Dozens of protesters bearing bearing photos of Stephon Clark and Black Lives Matter signs were arrested Monday night in a show of disobedience against the decision to not file charges against the police officers who killed Clark.
More than 80 people were arrested, police said.
Sacramento Police Capt. Norm Leong, who live-tweeted the protest, said the arrests were for unlawful assembly. He also said that five cars had been keyed during the demonstration.
Videos from the scene show a large group of police, including several mounted officers.
Sacramento Bee reporter Dale Kasler was also detained while covering the protest and was released after being held for about an hour, the paper reported .
The protest comes in the wake of prosecutors' decision on Saturday not to criminally charge two officers who fatally shot Clark last year in his grandmother's backyard.
Clark, who was unarmed, was shot seven times last March, including three times in the back, according to an autopsy released by the Sacramento County Coroner's Office. An independent autopsy found that Clark was shot eight times, with six of those wounds in his back, according to a forensic pathologist retained by Clark's family.
Authorities have said the two Sacramento officers who shot Clark on March 18 were responding to a report that a man had broken car windows and was hiding in a backyard. Police chased that man -- later identified as Clark -- who hopped a fence into his grandmother's property.
Police said they fired at Clark because they believed he was pointing a gun at them, but only a cellphone was found at the scene.
The killing sparked days of protests from activists who called for police accountability, part of the broader movement known as Black Lives Matter.
Decision not to charge
But on Saturday, Sacramento County District Attorney Anne Marie Schubert said that their investigation had to decide if officers broke the law.

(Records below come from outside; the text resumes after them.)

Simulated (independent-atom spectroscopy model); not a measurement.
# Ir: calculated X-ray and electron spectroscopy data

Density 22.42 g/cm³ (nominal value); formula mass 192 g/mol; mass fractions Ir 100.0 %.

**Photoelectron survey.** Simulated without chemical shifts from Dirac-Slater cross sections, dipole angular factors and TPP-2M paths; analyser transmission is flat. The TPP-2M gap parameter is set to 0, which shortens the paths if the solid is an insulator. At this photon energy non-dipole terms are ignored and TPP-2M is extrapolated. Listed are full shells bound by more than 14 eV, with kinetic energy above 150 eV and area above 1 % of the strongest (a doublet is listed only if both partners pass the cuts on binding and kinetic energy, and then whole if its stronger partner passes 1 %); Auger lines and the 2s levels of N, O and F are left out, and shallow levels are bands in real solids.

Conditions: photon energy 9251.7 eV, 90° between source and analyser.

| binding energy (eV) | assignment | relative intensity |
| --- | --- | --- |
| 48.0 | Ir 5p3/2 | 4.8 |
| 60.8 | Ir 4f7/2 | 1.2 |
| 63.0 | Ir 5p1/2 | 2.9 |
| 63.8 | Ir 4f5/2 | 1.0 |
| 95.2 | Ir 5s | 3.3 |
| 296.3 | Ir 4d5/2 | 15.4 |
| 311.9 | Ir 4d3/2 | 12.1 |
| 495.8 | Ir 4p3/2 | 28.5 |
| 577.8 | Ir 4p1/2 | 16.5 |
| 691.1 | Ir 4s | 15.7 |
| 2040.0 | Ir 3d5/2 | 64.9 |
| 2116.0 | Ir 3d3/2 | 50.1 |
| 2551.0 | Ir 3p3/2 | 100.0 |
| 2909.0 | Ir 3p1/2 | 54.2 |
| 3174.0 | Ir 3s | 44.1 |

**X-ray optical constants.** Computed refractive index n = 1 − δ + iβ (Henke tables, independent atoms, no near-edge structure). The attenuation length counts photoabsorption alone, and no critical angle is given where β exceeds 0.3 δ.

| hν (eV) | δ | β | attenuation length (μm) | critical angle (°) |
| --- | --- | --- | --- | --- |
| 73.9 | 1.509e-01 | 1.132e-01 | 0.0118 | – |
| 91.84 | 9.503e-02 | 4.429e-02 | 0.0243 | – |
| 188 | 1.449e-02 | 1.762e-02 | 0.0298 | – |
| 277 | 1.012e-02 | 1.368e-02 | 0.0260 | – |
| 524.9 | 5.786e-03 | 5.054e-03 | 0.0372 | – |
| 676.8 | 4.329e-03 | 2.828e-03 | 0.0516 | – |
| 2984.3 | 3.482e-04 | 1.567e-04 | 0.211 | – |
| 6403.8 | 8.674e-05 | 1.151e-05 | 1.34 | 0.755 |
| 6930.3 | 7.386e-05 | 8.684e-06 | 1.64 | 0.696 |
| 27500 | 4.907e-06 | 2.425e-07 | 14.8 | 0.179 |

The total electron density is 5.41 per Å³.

"When we look at the facts and the law, and we follow our ethical responsibilities, the answer ... is no," Schubert told reporters, hours after meeting with the family.
In the news conference, Schubert described Clark as a 22-year-old man going through a tumultuous time in his life, worried about jail time after being accused of assaulting the mother of his children days earlier.
He also had drugs in his system on the night he was shot and had searched the web on his phone for information about how a person can take his own life.
Clark's mother, SeQuette, told reporters outside a family member's home in Sacramento that she was outraged by the decision not to charge the officers.
"They executed my son," she said. "They executed him in my mom's backyard and it's not right."
Jamilia Land, a friend of Clark's family and a member of CA Families United for Justice, said in a statement that no prosecutor's "ruling can change the most important fact -- Stephon should be alive."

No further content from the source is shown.